Rating:So it comes to this. After a meteoric year, gloomy R&B act the Weeknd culminates its three part epic of sleaze, partying and enough drug references to threaten to make you aurally OD with Echoes of Silence. Since the release of House of Balloons in a shroud of grainy photos and the ensuing explosion of the blogosphere and then the follow up entry in the trilogy, Thursday, the Weeknd has, if not become household names, been praised to high heaven (or whatever realm of sex and codeine would pass for it). But singer Abel Tesfaye and producer Illangelo have a tough balancing act to pull off; after a staggering debut and a nearly equal follow-up, can the climax possibly meet expectations? Or is the high already gone, and this is just the comedown?
Strangely, Echoes of Silence is a little bit of both: admirable for its structural integrity and far less musically interesting than its predecessors. None of the nine tracks here match the head-turning, Siouxsie-sampling hook of “House of Balloons”/”Glass Table Girls” and none have the raw, paranoid force of “Life of the Party.” Instead, the songs on the end of the trilogy of releases are largely downbeat, swathed in synthesizers and Tesfaye’s ethereal, multi-tracked voice. This is not to say that they’re poorly written or produced; in fact, from a songwriting perspective, this might be some of the Weeknd’s finest work, relying far more on melody and Tesfaye’s lyrics than samples or shock value. In particular, the sheer number of self-references throughout Echoes of Silence feel more like the build up of a kind of debauched mythology, with callbacks to “Thursday” cropping up as a probably false apology in “The Fall” followed by a reference to “Lonely Star” in “Montreal.”
But here’s the thing: while the comparatively restrained tone of the songs feels like a kind of exhaustion that I choose to believe is an artistic choice rather than a dearth of creative energy, it also makes them far more dull. By stripping away the tricks and frills of its predecessors, Echoes of Silence completes the journey of a protagonist reaching the end of his rope, unable to get the same thrills from the same voices. And while that’s an admirable choice to culminate the theme of these linked released, not having those tricks and frills is equally less interesting to a listener. The only really novel element is the opening track, a cover of Michael Jackson’s “Dirty Diana” (re-titled “D.D.”) so faithful that it could almost qualify as a karaoke song, albeit one by a singer almost supernaturally able to imitate MJ’s vocals. But many of the songs simply offer retreads of the same material, like the singer emphasizing drug use and his general world weariness: “Don’t make me pop your cheap ass pills/ I used to do this for the thrill” or the deeply creepy sexual scenario of “Initiation.”
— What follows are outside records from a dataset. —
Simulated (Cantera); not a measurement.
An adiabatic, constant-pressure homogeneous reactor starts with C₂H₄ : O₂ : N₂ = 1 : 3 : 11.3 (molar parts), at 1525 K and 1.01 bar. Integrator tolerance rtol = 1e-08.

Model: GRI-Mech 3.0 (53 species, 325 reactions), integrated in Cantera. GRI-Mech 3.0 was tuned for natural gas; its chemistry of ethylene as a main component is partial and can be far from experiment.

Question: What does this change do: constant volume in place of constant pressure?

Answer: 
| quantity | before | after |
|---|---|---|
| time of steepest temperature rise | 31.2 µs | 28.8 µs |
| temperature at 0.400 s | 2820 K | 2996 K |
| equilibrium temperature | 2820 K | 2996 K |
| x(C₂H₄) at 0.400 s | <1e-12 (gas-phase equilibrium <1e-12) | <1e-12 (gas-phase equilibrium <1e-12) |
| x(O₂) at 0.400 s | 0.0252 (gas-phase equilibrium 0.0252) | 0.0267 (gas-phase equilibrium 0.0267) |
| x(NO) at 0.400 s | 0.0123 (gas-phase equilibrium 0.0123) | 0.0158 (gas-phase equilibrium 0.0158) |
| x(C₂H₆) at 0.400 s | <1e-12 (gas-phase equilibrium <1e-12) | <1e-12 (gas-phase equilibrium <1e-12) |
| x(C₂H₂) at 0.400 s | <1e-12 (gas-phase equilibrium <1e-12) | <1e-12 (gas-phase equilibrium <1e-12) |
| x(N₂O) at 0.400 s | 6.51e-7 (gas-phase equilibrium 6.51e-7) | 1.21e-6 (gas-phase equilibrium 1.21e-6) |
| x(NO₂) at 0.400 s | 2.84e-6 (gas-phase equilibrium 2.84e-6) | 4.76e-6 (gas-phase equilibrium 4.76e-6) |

Fittingly, the most haunting moment of three ghostly, decadent and sinister albums comes from the final title track “Echoes of Silence.” After all the misogyny, sexuality, club talk, lines, pills, puff, the album closes in a vast empty place, occupied only by Tesfaye’s voice and a quiet, spare piano. After it all, it simply ends with a lover being left behind, pleading, “I like the thrill/ Nothing’s gonna make me feel this real/ So baby don’t go home/ I don’t wanna spend tonight alone.” It’s a stark, lonely moment after all the bombast and sleaze. Echoes of Silence is a complicated album, if not quite the equal of its predecessors. Where they were dynamic and fascinating, it’s tragic, exhausted and sometimes even beautiful.